CFS group scheduling

[Posted July 2, 2007 by corbet]

Ingo Molnar's completely fair scheduler (CFS) patch continues to develop; the current version, as of this writing, is v18. One aspect of CFS behavior is seen as a serious shortcoming by many potential users, however: it only implements fairness between individual processes. If 50 processes are trying to run at any given time, CFS will carefully ensure that each gets 2% of the CPU. It could be, however, that one of those processes is the X server belonging to Alice, while the other 49 are part of a massive kernel build launched by Karl the opportunistic kernel hacker, who logged in over the net to take advantage of some free CPU time. Assuming that allowing Karl on the system is considered fair at all, it is reasonable to say that his 49 compiler processes should, as a group, share the processor with Alice's X server. In other words, X should get 50% of the CPU (if it needs it) while all of Karl's processes share the other 50%.

This type of scheduling is called "group scheduling"; Linux has never really supported it with any scheduler. It would be nice if a "completely fair scheduler" to be merged in the future had the potential to be completely fair in this regard too. Thanks to work by Srivatsa Vaddagiri and others, things may well happen in just that way.

The first part of Srivatsa's work was merged into v17 of the CFS patch. It creates the concept of a "scheduling entity" - something to be scheduled, which might not be a process. This work takes the per-process scheduling information and packages it up within a sched_entity structure. In this form, it is essentially a cleanup - it encapsulates the relevant information (a useful thing to do in its own right) without actually changing how the CFS scheduler works.

Group scheduling is implemented in a separate set of patches which are not yet part of the CFS code. These patches turn a scheduling entity into a hierarchical structure. There can now be scheduling entities which are not directly associated with processes; instead, they represent a specific group of processes. Each scheduling entity of this type has its own run queue within it. All scheduling entities also now have a parent pointer and a pointer to the run queue into which they should be scheduled.
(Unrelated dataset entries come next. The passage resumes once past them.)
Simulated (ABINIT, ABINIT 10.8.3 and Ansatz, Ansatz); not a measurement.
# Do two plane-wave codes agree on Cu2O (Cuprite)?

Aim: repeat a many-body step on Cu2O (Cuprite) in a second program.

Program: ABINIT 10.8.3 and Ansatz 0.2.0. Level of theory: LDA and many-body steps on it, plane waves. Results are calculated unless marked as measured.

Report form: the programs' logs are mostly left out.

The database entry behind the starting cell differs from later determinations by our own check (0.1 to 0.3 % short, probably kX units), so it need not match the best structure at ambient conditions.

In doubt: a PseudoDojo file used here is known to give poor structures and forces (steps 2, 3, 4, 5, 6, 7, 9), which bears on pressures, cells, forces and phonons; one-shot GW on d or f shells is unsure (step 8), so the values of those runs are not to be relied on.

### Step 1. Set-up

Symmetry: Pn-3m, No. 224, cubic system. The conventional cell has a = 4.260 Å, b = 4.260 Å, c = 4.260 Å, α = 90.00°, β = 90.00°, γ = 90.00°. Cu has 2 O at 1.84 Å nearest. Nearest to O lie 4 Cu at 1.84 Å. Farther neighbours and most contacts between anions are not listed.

By default, processes are at the top of the hierarchy, and each is scheduled independently. A process can be moved underneath another scheduling entity, though, essentially removing it from the primary run queue. When that process becomes runnable, it is put on the run queue associated with its parent scheduling entity.

When the scheduler goes to pick the next task to run, it looks at all of the top-level scheduling entities and takes the one which is considered most deserving of the CPU. If that entity is not a process (it's a higher-level scheduling entity), then the scheduler looks at the run queue contained within that entity and starts over again. Things continue down the hierarchy until an actual process is found, at which point it is run. As the process runs, its runtime statistics are collected as usual, but they are also propagated up the hierarchy so that its CPU usage is properly reflected at each level.

So now the system administrator can create one scheduling entity for Alice, and another for Karl. All of Alice's processes are placed under her representative scheduling entity; a similar thing happens to all of the processes in Karl's big kernel build. The CFS scheduler will enforce fairness between Alice and Karl; once it decides who deserves the CPU, it will drop down a level and perform fair scheduling of that user's processes.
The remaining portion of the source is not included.